Alamance County sheriff promotes first Black, first woman major in reshuffle
Montrese Dodson became Alamance County sheriff’s first Black, first woman major, taking over hiring, training and payroll as Terry Johnson seeks another term.

Alamance County Sheriff Terry S. Johnson has promoted Montrese Dodson to major, placing her in charge of the office’s training, standards, certification, hiring, payroll and other personnel work while Captain Mark Dockery joined the leadership reshuffle.
The move matters because the sheriff’s office does far more than patrol. It also handles detention, courtroom security, service of civil papers and animal control, so the people overseeing staffing and standards help shape how quickly the agency can fill openings, train deputies and keep day-to-day operations moving across the county.
Dodson, 47, is from Danville, Virginia, and rose through the agency from detention officer to major. Her promotion made her the first woman and the first Black person to reach that rank in the Alamance County Sheriff’s Office, a milestone that also signals a changing command structure inside one of the county’s most visible law-enforcement agencies.
Her background fits the job. Dodson has spent years on the front lines of recruitment and retention, work that has become increasingly important as law-enforcement agencies have struggled to staff up. The administrative portfolio she now oversees gives her direct influence over who gets hired, how employees are trained and whether personnel standards are consistently enforced across the office.

Dockery’s rise adds another layer to the shift. The 36-year-old Reidsville native dropped out of high school at 16, later enrolled at Rockingham Community College and worked his way into law enforcement through a less traditional path. His promotion, alongside Dodson’s, suggests Johnson is refreshing the upper ranks while keeping control of the office inside a familiar chain of command.
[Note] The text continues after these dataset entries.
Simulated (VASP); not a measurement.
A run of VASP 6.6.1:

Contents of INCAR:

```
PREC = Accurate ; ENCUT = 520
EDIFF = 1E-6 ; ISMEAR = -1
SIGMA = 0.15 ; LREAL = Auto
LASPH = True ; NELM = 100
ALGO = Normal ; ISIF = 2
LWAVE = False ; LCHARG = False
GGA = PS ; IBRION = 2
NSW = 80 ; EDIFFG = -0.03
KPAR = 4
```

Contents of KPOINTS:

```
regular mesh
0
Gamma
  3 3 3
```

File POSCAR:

Johnson has led the sheriff’s office since 2002 and the agency says he began his law-enforcement career in 1972, later retiring from the North Carolina State Bureau of Investigation in 2001 before being elected sheriff. He is now seeking a seventh term, having secured the Republican nomination after the March 3 primary and heading into the November ballot against unaffiliated candidate Shannon Long. In that election-year setting, the promotions read as more than a personnel announcement: they show who is being positioned to run the office if voters return Johnson to another term.